IT was the drug-fuelled race that went down as one of the most exciting – and notorious – in cycling history.

Ventoux is the name of the most daunting mountain encountered on the Tour de France, as well as being the scene of the famous story of Lance Armstrong and Marco Pantani battling it out to win the race. Both champions in their own right – Pantani winning the Tour de France in 1998, and Armstrong winning in 1999 – the pair went head-to-head on Mont Ventoux in 2000.

The two cyclists crossed the finish line together, with Pantani taking the win, but their careers very quickly spiralled in different directions: Armstrong went on to win seven consecutive Tour de France titles, while Pantani died four years later from a cocaine overdose.
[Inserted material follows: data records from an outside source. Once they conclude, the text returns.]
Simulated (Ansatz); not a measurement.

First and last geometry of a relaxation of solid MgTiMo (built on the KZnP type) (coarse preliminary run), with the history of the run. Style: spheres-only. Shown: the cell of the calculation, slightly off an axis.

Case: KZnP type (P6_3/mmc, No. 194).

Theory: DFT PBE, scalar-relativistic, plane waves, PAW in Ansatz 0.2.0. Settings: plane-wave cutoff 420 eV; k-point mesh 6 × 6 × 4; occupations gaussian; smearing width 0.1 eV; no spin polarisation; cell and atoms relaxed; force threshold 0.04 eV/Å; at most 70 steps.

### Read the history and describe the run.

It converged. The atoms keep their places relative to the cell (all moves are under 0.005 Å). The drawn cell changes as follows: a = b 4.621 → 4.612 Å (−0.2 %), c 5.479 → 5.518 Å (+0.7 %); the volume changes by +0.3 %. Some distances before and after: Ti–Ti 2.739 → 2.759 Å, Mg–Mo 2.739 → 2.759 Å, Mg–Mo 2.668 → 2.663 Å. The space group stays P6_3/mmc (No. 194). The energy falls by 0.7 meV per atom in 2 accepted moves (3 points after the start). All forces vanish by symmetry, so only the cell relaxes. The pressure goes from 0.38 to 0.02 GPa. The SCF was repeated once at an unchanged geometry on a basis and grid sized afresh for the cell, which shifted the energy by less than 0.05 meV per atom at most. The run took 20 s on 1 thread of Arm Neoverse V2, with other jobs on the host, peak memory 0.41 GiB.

Years later, we now know that both Armstrong and Pantani were guilty of doping during their careers, but while Armstrong continued to deny, lie, and cheat his way to success, Pantani paid the ultimate price.

The story of these two rivals has fascinated Tom Barnes, from 2Magpies Theatre, since he started getting into the Tour de France in 2012.

He said: “This was the sort of time when a lot of the Lance Armstrong stuff was becoming public. So I was looking back at that story with a very different lens knowing everything we now know about doping. That really changed the colour of it and the way people used to talk about it at the time was very different to the way people were talking about it then.

“That was when it became interesting and I started thinking about their different styles and traits but also the similarities in their lives which led them to that point – and then how everything changed straight afterwards.”

It was all those ingredients which made Tom, who is the show’s director, think he could turn the story into a theatre production for his Nottingham-based company 2Magpies.

He added: “It became a theatre show relatively quickly in my head but I really didn’t think anybody would want to watch it.

“So at first I didn’t mention it to anybody but then when I did people said they were interested.

“After that it came about quite quickly and now it’s doing its third tour of the UK.”

Alex Gatehouse will play Armstrong and Matt Seager will play Pantani in a show that will use road bikes mounted onto turbo trainers and a video accompaniment to give a sense of that intense race.

Ventoux is an hour which is similar to the time taken by the two cyclists to ascend the mountain.

And the production will also look back to moments in Armstrong and Pantani’s lives leaving the audience to make up their own minds about who the ‘hero’ and ‘villain’ is as more information is revealed.

Tom said: “I actually defended Armstrong a bit longer than most people did because he overcame other obstacles in his life and he still was an incredible cyclist, doping or no doping.

“But what really changed my mind was how he reacted to the allegations. He was a pretty awful person in terms of his demeanour around it all. One of the things in Ventoux is the way that despite doing very similar things Pantani and Armstrong are treated so differently now.

“One is pretty revered and the other is the grand villain of professional cycling but the lines are really grey. They are perceived to be so different but their actions were similar so I think that’s where the most interesting bit of it comes from.”

Ventoux was first put on stage in May 2015. Tom used to play Pantani then and got the added bonus of getting in shape.

He added: “After a six show week it is exhausting. When we did it at Edinburgh Fringe a couple of years ago we did 18 shows in 18 days and I lost a frightening amount of weight and gained quite a lot of new leg muscles.”